Netdev Archive mirror
 help / color / mirror / Atom feed
From: Andy Gospodarek <andrew.gospodarek@broadcom.com>
To: David Wei <dw@davidwei.uk>
Cc: Andy Gospodarek <andrew.gospodarek@broadcom.com>,
	Vadim Fedorenko <vadim.fedorenko@linux.dev>,
	Ajit Khaparde <ajit.khaparde@broadcom.com>,
	Wei Huang <wei.huang2@amd.com>,
	linux-pci@vger.kernel.org, linux-kernel@vger.kernel.org,
	linux-doc@vger.kernel.org, netdev@vger.kernel.org,
	bhelgaas@google.com, corbet@lwn.net, davem@davemloft.net,
	edumazet@google.com, kuba@kernel.org, pabeni@redhat.com,
	alex.williamson@redhat.com, michael.chan@broadcom.com,
	manoj.panicker2@amd.com, Eric.VanTassell@amd.com
Subject: Re: [PATCH V1 8/9] bnxt_en: Add TPH support in BNXT driver
Date: Fri, 10 May 2024 16:33:14 -0400	[thread overview]
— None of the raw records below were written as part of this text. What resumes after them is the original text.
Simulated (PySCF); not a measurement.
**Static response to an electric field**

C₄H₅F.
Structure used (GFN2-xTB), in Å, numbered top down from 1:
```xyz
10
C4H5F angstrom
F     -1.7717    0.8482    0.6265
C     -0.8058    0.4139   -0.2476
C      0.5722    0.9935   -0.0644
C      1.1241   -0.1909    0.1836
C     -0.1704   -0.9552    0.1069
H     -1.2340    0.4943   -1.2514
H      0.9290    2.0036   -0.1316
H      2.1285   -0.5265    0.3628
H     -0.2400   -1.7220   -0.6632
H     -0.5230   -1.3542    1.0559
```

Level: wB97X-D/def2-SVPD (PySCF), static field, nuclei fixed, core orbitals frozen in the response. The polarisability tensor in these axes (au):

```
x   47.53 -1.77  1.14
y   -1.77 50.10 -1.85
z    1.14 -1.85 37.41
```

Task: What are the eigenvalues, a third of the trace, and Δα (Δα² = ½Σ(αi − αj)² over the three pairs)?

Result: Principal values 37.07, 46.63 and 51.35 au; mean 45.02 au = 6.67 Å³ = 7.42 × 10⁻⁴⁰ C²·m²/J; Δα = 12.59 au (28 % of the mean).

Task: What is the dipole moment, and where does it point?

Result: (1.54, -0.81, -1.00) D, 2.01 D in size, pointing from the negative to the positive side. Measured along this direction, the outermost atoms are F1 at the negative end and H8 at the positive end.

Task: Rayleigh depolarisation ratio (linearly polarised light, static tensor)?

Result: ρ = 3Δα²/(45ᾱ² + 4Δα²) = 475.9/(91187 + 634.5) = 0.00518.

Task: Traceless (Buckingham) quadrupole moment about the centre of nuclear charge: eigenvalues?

Message-ID: <Zj6EimbBR9hp_ILT@C02YVCJELVCG.dhcp.broadcom.net> (raw)
In-Reply-To: <0ef50183-42d4-4abd-adeb-bd92b030fe6a@davidwei.uk>

On Fri, May 10, 2024 at 01:03:50PM -0700, David Wei wrote:
> On 2024-05-10 08:23, Andy Gospodarek wrote:
> > On Fri, May 10, 2024 at 11:35:35AM +0100, Vadim Fedorenko wrote:
> >> On 10.05.2024 04:55, Ajit Khaparde wrote:
> >>> On Thu, May 9, 2024 at 2:50 PM Vadim Fedorenko
> >>> <vadim.fedorenko@linux.dev> wrote:
> >>>>
> >>>> On 09/05/2024 17:27, Wei Huang wrote:
> >>>>> From: Manoj Panicker <manoj.panicker2@amd.com>
> >>>>>
> >>>>> As a usage example, this patch implements TPH support in Broadcom BNXT
> >>>>> device driver by invoking pcie_tph_set_st() function when interrupt
> >>>>> affinity is changed.
> >>>>>
> >>>>> Reviewed-by: Ajit Khaparde <ajit.khaparde@broadcom.com>
> >>>>> Reviewed-by: Andy Gospodarek <andrew.gospodarek@broadcom.com>
> >>>>> Reviewed-by: Wei Huang <wei.huang2@amd.com>
> >>>>> Signed-off-by: Manoj Panicker <manoj.panicker2@amd.com>
> >>>>> ---
> >>>>>    drivers/net/ethernet/broadcom/bnxt/bnxt.c | 51 +++++++++++++++++++++++
> >>>>>    drivers/net/ethernet/broadcom/bnxt/bnxt.h |  4 ++
> >>>>>    2 files changed, 55 insertions(+)
> >>>>>
> >>>>> diff --git a/drivers/net/ethernet/broadcom/bnxt/bnxt.c b/drivers/net/ethernet/broadcom/bnxt/bnxt.c
> >>>>> index 2c2ee79c4d77..be9c17566fb4 100644
> >>>>> --- a/drivers/net/ethernet/broadcom/bnxt/bnxt.c
> >>>>> +++ b/drivers/net/ethernet/broadcom/bnxt/bnxt.c
> >>>>> @@ -55,6 +55,7 @@
> >>>>>    #include <net/page_pool/helpers.h>
> >>>>>    #include <linux/align.h>
> >>>>>    #include <net/netdev_queues.h>
> >>>>> +#include <linux/pci-tph.h>
> >>>>>
> >>>>>    #include "bnxt_hsi.h"
> >>>>>    #include "bnxt.h"
> >>>>> @@ -10491,6 +10492,7 @@ static void bnxt_free_irq(struct bnxt *bp)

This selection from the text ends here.